Co-opting open source's good name

Is O'Reilly & Associates bending the definition of open source as it promotes a book on the subject?

Published May 20, 1999 4:00PM (EDT)

Last month Al Gore riled free software fans by declaring his campaign Web site part of the "open-source" movement -- even as the site employed Microsoft software to serve up its pages. But you could forgive him; he probably had no idea what he was talking about. On Tuesday, however, a company that should have known better fell into a similar trap -- abusing the term "open source" in the service of its own marketing efforts.

Computer book publisher O'Reilly & Associates announced that it was "open sourcing" its recent compendium of essays, "OpenSources: Voices From the Open Source Revolution." Henceforth, read the press release, the entire book would be "freely available (or 'open-sourced')" from the O'Reilly Web site.

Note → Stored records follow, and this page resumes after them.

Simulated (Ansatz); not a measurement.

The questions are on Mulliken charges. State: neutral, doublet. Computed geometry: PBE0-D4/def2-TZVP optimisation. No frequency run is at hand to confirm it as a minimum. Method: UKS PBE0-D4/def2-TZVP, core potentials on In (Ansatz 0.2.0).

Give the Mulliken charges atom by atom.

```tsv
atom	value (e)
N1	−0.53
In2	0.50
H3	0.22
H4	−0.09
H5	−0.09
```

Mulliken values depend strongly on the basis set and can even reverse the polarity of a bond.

Just one little problem -- "open source" doesn't mean just giving people something for free. Much more significantly, the term refers to the right to muck around with the actual source code, to allow people to make changes as they so desire. That's how open-source software development works. As the official Open Source Definition states "the mere ability to read source isn't enough to support independent peer review and rapid evolutionary selection. For rapid evolution to happen, people need to be able to experiment with and redistribute modifications."

Most people, Richard Stallman aside, might agree that a book is a different animal than a computer program. So Tim O'Reilly, CEO of O'Reilly & Associates, has a defensible point when he argues that "unlike computer source code, you don't want people changing the primary source material."

But if O'Reilly & Associates don't want people futzing with the source, then maybe the company shouldn't call what it is doing "open source." As John Gilmore, one of the founders of the open-source software and services company Cygnus Systems, noted in an e-mail to the Free Software Business mailing list, "Open Source has nothing to do with making frozen and unmodifiable images available over the Internet ... There sure are a lot of people trying to claim they are 'Open Source' while reserving all sorts of important rights to themselves alone."

As Gilmore later pointed out, "O'Reilly is one of the few companies who actually understand open source -- I'm surprised that they made this mistake. It was probably an accident."

Representatives of O'Reilly were not available to comment. But even if the wording of the press release was an accident, it could still have unfortunate consequences. One such consequence might be disillusionment on the part of the people who are actually doing open source, as they see the symbols of the movement co-opted for marketing purposes. As Eric Raymond, president of the Open Source Initiative (which owns the "open source" trademark), said, "Errors like this have the potential to do a lot of damage."